IFF, like any other sentient organisation, has been thinking about the causes and consequences of the global economic and financial crisis. We recently brought together a number of members in a workshop to take stock of our collective analysis, scanning and conversation of recent months - and to see what we might have to offer to a wider constituency.
The IFF financial crisis workshop report notes that the financial crisis is now widely recognised as a ‘conceptual emergency‘ in IFF terms. Part of the mainstream analysis is precisely about how we came to rely on concepts and mathematical models that proved (like all models) inadequate to complex human reality. Wired’s article on David Li’s ‘formula that killed Wall Street‘ is a parable for our times on the often misleading power of simple answers to complex questions. Paul Krugman makes the same point:
‘Some people say that our economic problems are structural, with no quick cure available; but I believe that the only important structural obstacles to world prosperity are the obsolete doctrines that clutter the minds of men.’
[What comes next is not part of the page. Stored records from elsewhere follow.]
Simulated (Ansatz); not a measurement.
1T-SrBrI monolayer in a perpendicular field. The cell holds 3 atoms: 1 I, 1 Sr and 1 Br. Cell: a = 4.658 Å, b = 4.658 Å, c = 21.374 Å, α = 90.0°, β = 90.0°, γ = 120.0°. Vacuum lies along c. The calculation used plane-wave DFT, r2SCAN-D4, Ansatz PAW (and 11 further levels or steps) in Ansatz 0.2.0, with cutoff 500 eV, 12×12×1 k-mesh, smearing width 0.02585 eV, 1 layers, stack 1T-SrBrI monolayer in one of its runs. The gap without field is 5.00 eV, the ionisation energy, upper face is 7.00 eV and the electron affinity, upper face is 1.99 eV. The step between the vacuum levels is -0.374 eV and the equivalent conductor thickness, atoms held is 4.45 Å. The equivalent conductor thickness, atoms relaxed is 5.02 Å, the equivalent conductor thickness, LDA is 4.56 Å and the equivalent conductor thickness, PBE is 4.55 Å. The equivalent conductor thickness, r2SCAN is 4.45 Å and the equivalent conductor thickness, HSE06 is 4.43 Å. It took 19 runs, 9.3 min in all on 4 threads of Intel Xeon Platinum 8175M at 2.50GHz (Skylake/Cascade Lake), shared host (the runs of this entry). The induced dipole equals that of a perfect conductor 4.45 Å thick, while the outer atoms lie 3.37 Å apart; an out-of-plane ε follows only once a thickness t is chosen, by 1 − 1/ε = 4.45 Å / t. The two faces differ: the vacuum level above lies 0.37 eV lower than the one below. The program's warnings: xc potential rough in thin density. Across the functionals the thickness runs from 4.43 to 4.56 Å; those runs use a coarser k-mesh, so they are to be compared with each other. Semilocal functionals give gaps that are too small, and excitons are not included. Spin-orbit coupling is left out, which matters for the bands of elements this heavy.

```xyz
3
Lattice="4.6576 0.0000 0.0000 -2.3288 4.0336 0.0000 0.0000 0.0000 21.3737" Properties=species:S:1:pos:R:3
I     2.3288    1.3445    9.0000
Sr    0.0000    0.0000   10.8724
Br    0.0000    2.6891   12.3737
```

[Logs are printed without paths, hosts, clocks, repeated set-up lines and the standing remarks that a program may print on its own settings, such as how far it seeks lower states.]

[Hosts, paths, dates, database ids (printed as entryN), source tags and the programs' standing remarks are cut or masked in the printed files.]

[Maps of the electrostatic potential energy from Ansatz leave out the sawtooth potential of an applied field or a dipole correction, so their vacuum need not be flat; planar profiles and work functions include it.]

In our workshop we explored some of those assumptions, doctrines, that are now open to challenge. Here are a few:
- ‘Events that cannot be predicted are not going to happen’ - Challenge: black swans can be anticipated.
- ‘Better regulation will prevent future crises’ - Challenge: the modern economy is an edge of chaos phenomenon, the cliff will always give way from time to time.
- ‘The stimulus packages will work’ - Challenge: not if they fail to account for systemic effects beyond the intention of any individual rational actor, and not if they only serve to repair the bubble effect in the existing system.
- ‘We just need to wait for the upturn in global economic growth’ - Challenge: there are significant structural shifts in the global economy ahead that may have a big impact on global growth patterns, financial crisis or not.
If we are willing to entertain these challenges, and engage with the true level of uncertainty in the future environment, we will be both better prepared for anticipated future shocks and to take advantage of otherwise hidden opportunities.
The workshop concluded with some of the ‘promising seeds of hope’ we see ahead, including the next big economic plays required to replenish the global coffers, and the opportunities for NGOs and others to shift the global system decisively towards more sustainable models. Indeed, one of the great uncertainties is who will prevail: those who seek to repair the old system or those who want to innovate the new?